Not related to your general point about offering premium performance for a price, but I don’t think it works like that. I think you are assuming a file is stored in a Vault (replicated to three other Vaults, each containing the whole file). Whereas it is a chunk (1MB) of a file that is stored on a Vault, and replicated to three other Vaults. Therefore you can’t request one chunk from Vault1, another from Vault2 etc, or rather, this is what always happens.
So SAFE always delivers the get each chunk from a different Vault performance feature and there is no benefit from upping redundancy beyond 4 Vaults.
I was calling the 1MB parts slices and a chunk a part of that slice, perhaps I should’ve used the terms differently.
There’s no technical reason why a client wouldn’t be able to request only a part of that 1 MB part, though it may currently not be implemented. If so I think it should be, it would give a huge boost to download speeds, and the idea in my OP would become possible.

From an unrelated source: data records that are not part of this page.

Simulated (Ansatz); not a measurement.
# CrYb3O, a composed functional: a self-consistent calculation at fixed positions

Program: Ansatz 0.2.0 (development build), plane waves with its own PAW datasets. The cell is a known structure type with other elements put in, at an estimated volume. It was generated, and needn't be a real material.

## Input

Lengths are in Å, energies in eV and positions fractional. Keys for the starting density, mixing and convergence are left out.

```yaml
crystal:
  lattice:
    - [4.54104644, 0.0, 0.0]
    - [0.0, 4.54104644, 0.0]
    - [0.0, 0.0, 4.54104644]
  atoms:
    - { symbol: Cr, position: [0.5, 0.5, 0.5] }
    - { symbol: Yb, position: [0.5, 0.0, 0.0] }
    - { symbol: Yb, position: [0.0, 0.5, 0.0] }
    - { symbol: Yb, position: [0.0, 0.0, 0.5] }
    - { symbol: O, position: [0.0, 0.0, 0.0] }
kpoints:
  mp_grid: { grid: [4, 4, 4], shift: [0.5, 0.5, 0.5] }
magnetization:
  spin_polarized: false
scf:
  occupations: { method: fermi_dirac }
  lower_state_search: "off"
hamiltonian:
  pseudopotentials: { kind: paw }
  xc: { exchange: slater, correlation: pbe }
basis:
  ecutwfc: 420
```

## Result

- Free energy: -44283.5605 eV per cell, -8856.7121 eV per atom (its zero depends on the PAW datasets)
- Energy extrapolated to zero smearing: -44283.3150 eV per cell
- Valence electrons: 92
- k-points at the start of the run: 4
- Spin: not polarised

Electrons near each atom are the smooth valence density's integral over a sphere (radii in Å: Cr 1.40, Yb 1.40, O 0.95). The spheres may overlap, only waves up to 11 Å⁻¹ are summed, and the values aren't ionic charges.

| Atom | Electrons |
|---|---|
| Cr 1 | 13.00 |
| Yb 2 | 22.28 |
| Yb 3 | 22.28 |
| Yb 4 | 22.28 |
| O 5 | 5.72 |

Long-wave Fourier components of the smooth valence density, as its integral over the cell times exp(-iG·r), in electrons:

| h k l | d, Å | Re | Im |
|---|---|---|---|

My understanding (I think David Irvine said this recently), is that yes, the API can request a small piece of 1MB chunk, but it is always the whole chunk that is returned (and presumably vice versa). I can see how it might seem inefficient, but efficiencies in systems like this are often counter-intuitive, so it may not be so.
I thought there are at least four copies of each chunk.
Lets say Vault A - D contain the same replicated chunk. When Vault B goes offline a new vault, Vault E, will replicate and start serving the chunk. So, there are always at least four replicated copies of the chunk on the Network. As I understand it, when Vault B comes back online there will be five copies of the chunk.
Over time, it is likely that there will be more than four replicated copies of each chunk; but the network will always try to keep four copies available at all times.
The network will calculate the min number to never lose any data! This is important, we are guessing 4, but it will be dynamic later. There should be no data lost of any kind whatsoever, but more importantly a human should not try and calculate this.
This is common problem in data redundancy on servers. Since a chunk is 1 mb it is so easy to replicate it on demand. Since the nodes that are storing data are so far apart from eachother the event that causes an outage on an individual node does not correlate likely.
Plus a data chunk requiring a strong node to serve the data goes to the strong nodes; A data chunk not so frequently accessed goes to a node with probably less bandwidth and thus that node is relied upon less frequently. It is important to note also that data chunks get stored first on nodes thats are strongest; and lastly on weak nodes if at all.
This being said. The data redundancy of four is sufficient enough on this dynamic network. One must remove the server idea from the equation that there is not just only one node available to the data chunk to store the data. There is the whole planet of nodes at disposal to immediately replicate the data chunk. Small data pieces replicate quickly is what allows for this to take place.
Storing more data chunks per file will simply cause more space to be utilised; and that would make sense to make more fault tolerance in huge servers but even there they cannot afford to hardly replicate beyond three times. Four is such a gift; not to mention it is done so in a distributed manner which further adds to evolutionary reliability in terms of data storage.
Not smarter ;-), by far, it is a guess to be tested, based on older kadmelia networks like guntilla/emule where 8/20 replicas was enough, but when all connections were very light, i…e not checked for many hours/weeks/months between churn events. As we are milliseconds between churn events then the chance of 4 nodes going down in the average churn event seems unrealistic. This is good, but potentially too good, we may not need 4 copies (kademlia republish is 24 hours, refresh == 60 mins). 4 copies may be way too much IMHO.
The bottom line for us. is that we lose no data, beyond that is just more caching really and not necessary.
I think it’s part of the deduplication process, if the file content is exactly the same, then only one file will exist in the mist…the name doesn’t alter that.
However if you slightly changed the file itself, it might get past as unique.
There are discussions on here that debate this topic from the perspective of video files, different compression schemes, throw in an extra frame etc…it’s going to be interesting to experiment with this, should provide some good threads on here.